Hampstead Cricket Club (HCC) is celebrating its 150th birthday in 2015. There was a charity dinner at Lords on Thursday night, and other events are planned throughout the year both on and off the Lymington Road ground. All have been organised by West Hampstead resident and club chairman, Jim Carter, inbetween filming series six of Downton Abbey!

Hampstead residents have been playing cricket – or forms of the game – for hundreds of years. They used cleared land on the Heath or any other open space for informal games before clubs were established. In August 1802, 11 gentlemen of Highgate challenged 11 gentlemen of Hampstead to a match, for a purse of 500 guineas. This was a huge amount of money, equivalent to about £40,000 today. Highgate won by 54 runs, noting ‘even betting at the start.’ A few weeks earlier, many of the players had been part of a combined Hampstead and Highgate team that played for the same prize money and beat the MCC (Marylebone Cricket Club – the governing body of cricket as well as a team) by 112 runs.

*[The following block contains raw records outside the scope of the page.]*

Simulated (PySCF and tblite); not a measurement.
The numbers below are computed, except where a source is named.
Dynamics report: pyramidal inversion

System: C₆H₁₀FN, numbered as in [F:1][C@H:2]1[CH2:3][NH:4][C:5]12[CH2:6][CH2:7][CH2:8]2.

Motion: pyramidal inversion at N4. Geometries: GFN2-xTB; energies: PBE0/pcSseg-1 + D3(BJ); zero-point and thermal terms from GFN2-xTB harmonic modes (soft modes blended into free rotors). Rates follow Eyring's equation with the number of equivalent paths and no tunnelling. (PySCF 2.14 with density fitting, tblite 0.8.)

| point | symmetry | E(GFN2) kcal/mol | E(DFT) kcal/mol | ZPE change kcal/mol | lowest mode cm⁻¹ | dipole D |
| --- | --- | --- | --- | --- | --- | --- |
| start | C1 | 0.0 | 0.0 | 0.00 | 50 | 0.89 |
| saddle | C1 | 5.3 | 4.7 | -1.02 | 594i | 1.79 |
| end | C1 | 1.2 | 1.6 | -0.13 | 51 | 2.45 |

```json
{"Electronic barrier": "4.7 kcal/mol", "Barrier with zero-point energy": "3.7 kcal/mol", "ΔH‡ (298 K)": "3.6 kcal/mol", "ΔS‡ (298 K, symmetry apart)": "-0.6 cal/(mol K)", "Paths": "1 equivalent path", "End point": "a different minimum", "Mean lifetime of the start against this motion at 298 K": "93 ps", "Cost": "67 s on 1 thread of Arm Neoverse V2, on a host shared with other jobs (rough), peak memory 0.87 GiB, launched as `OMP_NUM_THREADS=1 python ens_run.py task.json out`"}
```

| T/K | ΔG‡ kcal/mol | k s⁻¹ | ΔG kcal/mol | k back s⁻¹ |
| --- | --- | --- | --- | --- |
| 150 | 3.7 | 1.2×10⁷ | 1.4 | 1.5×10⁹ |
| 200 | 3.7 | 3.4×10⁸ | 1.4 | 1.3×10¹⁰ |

The Hampstead Cricket Club that we know today wasn’t the first to use the name. By 1851, there was a club of that name renting a field north of England’s Lane and membership was limited to 60 players. When the land was built on, around 1870, the club closed or amalgamated.

The nearby Eton and Middlesex Cricket Ground was open by 1857. It started close to the northwest slopes of Primrose Hill, but migrated westwards as building crept ever closer. Eventually it covered 16 acres, roughly the western end of the present Elsworthy Road and Wadham Gardens, over towards Avenue Road. As far as we can tell, the St John’s Wood Club that played here became Hampstead Cricket Club. In 1871, the club moved to St Mary’s Fields, open land north of the church of the same name on Abbey Road, and was renamed as the St John’s Wood (Hampstead) Club.

The Club’s new landlords were the Maryon Wilson family, lords of the manor of Hampstead. But when the line of Priory Road was agreed and building plans were made for the land between there and Finchley Road, the club was again forced to leave. They relocated to the present site on Lymington Road in 1877, then described as a cultivated arable field with growing crops of turnips, mangold wurzel, potatoes.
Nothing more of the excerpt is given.